Cinema has been an accepted part of or lives for so long that it’s easy to not question the affect that it can have on us. And when it comes to violence in films, that may actually be a momentous oversight – our over-consumption may have led to a certain desensitization, a blasé acceptance of what is socially unacceptable.
The recent spate of "torture porn" films – Saw, Hostel et al – have raised questions about screen violence, but ultimately, these are just a grotesque and extreme end of a massive wedge – from Star Wars, Westerns and Home Alone up to Rambo and Donkey Punch, violence in one form or other is Hollywood’s bread and butter.
Michael Haneke’s Funny Games, a shot-for-shot English-language remake of his 1997 Austrian shocker, is a brutal wake-up call on that state of affairs, one part ctrl-alt-delete reboot, one part icy bucket of water tipped over our heads.
It’s quite hard to review this in the traditional sense, as it’s more of an experience than a film. There’s little to say about it in terms of plot – Ann (Naomi Watts) and George (Tim Roth) take their son to their holiday house in the Hamptons for a break. While there, two presentable preppy lads Paul (Michael Pitt) and Peter (Brady Corbet) genteelly invite themselves in before holding them hostage and slowly, coldly and systematically destroying them, both physically and emotionally, even betting them that they won’t be alive in 12 hours’ time. It’s truly shocking stuff – the tension is unbearable, the horror palpable.
Like the "torture porn" films, the film’s reliance on brutality could open it to accusations of exploitation, and it does share certain traits with such grindhouse exploitationers as I Spit On Your Grave, Fight For Your Life and Henry: Portrait Of A Serial Killer – the crude and sparse simplicity and the measured cruelty.
But unlike them, here such tactics are used to make a point. By stripping away the niceties of modern cinema and focusing purely on the abusive acts, we are forced to question that which we have for so long passively consumed.
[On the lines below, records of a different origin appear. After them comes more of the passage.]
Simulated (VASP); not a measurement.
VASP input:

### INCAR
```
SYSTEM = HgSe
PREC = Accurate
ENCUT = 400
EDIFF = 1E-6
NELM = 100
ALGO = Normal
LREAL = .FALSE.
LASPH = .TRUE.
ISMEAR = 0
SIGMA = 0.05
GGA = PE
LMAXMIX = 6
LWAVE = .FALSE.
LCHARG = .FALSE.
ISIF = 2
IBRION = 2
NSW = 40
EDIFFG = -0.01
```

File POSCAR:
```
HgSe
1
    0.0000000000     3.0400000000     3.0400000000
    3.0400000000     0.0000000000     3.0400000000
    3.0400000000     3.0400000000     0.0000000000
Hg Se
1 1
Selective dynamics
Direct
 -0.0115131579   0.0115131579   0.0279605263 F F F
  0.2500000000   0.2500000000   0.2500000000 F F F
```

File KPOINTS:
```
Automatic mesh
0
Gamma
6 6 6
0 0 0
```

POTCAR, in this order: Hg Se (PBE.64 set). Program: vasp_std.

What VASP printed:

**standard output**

Make no mistake about it, we’re given no place to hide from the horror. All throughout, there is an adopted blandness to the set and scenery that heightens the brutal moments. Traditionally, soundtrack has the ability to subconsciously guide you through a film or provide comfort, here there is none; likewise, characterisation can drag you by the nose – take the case of Dexter which portrays a serial killer in a sympathetic light – but all of the characters in Funny Games are models of neutrality.
You aren’t encouraged to root for George and Ann, while the abusers are well-mannered middle-class kids who give no clue to their actions. All this leaves you with is your own, uninfluenced gut reaction to the torture – and that’s the painful spot Haneke is trying to hit.
Actually, there is very little in the way of on-screen violence, but don’t worry, that doesn’t make it any easier, such is the psychological trauma, for both the characters and us.
Despite drawing strength from its vérité approach, Haneke frequently uses tricks to remind us that we’re watching a film, damning us for contributing to the atrocity. We’re guilty for choosing to watch it. It’s our bloodlust that keeps the industry going. Sheesh.
The further the film progresses, the more you realise that you aren’t in Kansas anymore and the traditional Hollywood payback payoff – the pat justification for violence – isn’t on the cards. Really, it doesn’t get any easier or prettier.
Let’s not be under any illusion about this, Funny Games is a truly horrible, gut-wrenching, torturous film to watch – there is almost no context in which it is ideal viewing (don’t follow this dumb schmuck’s lead and watch it last thing at night, that’s my tip).
But that’s the whoooooole point. As our country struggles with knife crime, this challenges the way in which cinema has helped desensitize us to the brutality head-on.
We’re so used to cinema being a medium for entertainment, that we’ve lost sight of the fact that it is still an art form and as such it is under no obligation to paint pretty pictures; art’s responsibility is to challenge held views and shape our view of our world. Sorry if this is a bit pompous, but the closest thing I can compare it to is Picasso’s Guernica, a sprawling, ugly work that sought to convey the horror of the Spanish civil war – Funny Games seeks to attempt the same thing with today’s society.
Having seen it, I really badly need something fluffy, like Wall-E, just so I can feel human again. Seriously, Funny Games does that to you.
It’s painfully full-on and if you it’s not something I feel happy to advise anyone to watch, but if you have an open mind there’s a searing experience to be had.